Eudaly: Past as prologue

T.A. Barnhart

I am proud of the support I’ve given women candidates in Oregon. I will always support a woman candidate if she’s qualified for office; I might defer to a man of color under certain circumstances, of course, but for the same reasons I support women. But I do what I can to push real representation forward.

Which is why not simply opposing a woman candidate but doing so vigorously is difficult for me. I know a lot of people are enthused about Chloe Eudaly; I’m not one of them. I’ve not only seen no indication that she is qualified to sit on the City Council, her past practices as a business owner demonstrate to me just how unqualified she is.

Let’s start with what we learned from The Oregonian’s report on Eudaly’s business:

She did not monitor her bookkeeper, as in: Did you file my taxes this year? How come I haven’t seen any tax forms to review and sign?

She’s not registered as a business with the City of Portland. As a quick comparison, I looked up Powell’s Books; they were listed as “In Compliance”. (It is illegal to do business in the city of Portland without a business license.)

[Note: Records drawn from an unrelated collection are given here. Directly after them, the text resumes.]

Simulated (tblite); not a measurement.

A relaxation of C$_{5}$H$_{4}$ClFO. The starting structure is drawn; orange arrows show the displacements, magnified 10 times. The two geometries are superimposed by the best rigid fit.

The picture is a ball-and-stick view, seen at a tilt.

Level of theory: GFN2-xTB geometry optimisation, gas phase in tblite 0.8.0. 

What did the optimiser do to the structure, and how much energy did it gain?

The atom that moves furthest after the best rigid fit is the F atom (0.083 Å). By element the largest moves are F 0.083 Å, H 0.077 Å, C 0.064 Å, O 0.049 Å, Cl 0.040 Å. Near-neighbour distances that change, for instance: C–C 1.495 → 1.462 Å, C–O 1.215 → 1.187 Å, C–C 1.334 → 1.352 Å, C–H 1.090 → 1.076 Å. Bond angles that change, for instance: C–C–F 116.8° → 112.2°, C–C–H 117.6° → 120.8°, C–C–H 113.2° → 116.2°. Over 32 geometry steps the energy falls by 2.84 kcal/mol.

She has repeatedly failed to register her business with the Secretary of State’s office; as of now, she is not registered to do business in Oregon. Has not been for over six years. Her business is listed as “Inactive”, and her business address isn’t even correct. Filing this paperwork is simple; even I’ve managed to do it in the past. (And since she markets herself as an “LLC” she underscores her failure to maintain her legal business status with the state.)

A major point not covered in the article: Eudaly relies heavily on unpaid staffers at Reading Frenzy. Question: How much of her staffing is unpaid? She actively recruits these through her website, which might be fine if it were a coop or a community project (ie, tool library). It is not: it’s a for-profit enterprise.

And the use of unpaid labor is, of course, illegal.

She also has dipped into the Kickstarter well repeatedly. Not to pay her back taxes or even the $50 to register her business with the state. Nor even to pay employees, but to create special products to sell. Her second Kickstarter, for example, in Spring 2011, raised $4,245 to produce prints to sell to support the business – and, as it appears all of these sold, she grossed at least $25,000 from those print (no record of the fourth prints quantity or sale price, but assuming a run similiar to the others, she probably grossed $7,500.)

And she raised this money after failing to re-register with the Secretary of State’s office; she never found the time to pay the $100 annual fee despite the Kickstarter’s huge success.

I have no problem with her running a Kickstarter to support and promote her business; congratulations to her and her friends and supporters for this success. But why isn’t she taking care of the basics: why isn’t she taking care of the basics?

“Despite outstanding debts, [in 2016] Eudaly steered more than $2,100 in cash from Reading Frenzy to her campaign.”
The IRS might wonder about her priorities.

One Kickstarter raised over $50,000 – and again, she failed to pay the $100 fee to the state to register her business lawfully. (She went into that Kickstarter after taking a $22,000 loan from friends – but no indication of whether the KS would repay that or be in addition.)

Here’s what I wonder, and I’ve seen nothing to change my mind since a debate earlier this year: Eudaly has failed repeatedly over the years to obey basic laws for business owners in Portland. She has failed to monitor her own business’ taxes. She uses unpaid labor in her for-profit business. How can we expect a novice who has demonstrated incompetence at this level to given responsibility for even a single city bureau?

In the past few years, we’ve seen two novice city councilors, Steve Novick and Amanda Fritz, come into office and struggle mightily in their first terms. Fritz almost got turfed out by Mary Nolan after her first term, and we see Novick having to fight to hang on to his seat. Why wouldn’t Eudaly, like those two, become a competent city councilor?

Both Fritz and Novick came into office with far more experience than Eudaly would have, and both struggled mightily (both suffered with problematic mayors, too, something Portland won’t face in 2017). Eudaly, with her problematic record as a business owner, inspires only trepidation in me as to her ability to handle the job – or even to grow into it.

And with some incredible challenges facing this city in the wake of the Hales’ mayorality, we need experienced, competent bureau leaders. I still trust Steve Novick to become the councilor so many of us hoped he would be when we elected him four years ago. I have zero trust that Chloe Eudaly has the chops for this job. Her record as a business owner tells me that she’s a poor business owner. Putting her on the Portland City Council would bad for our city.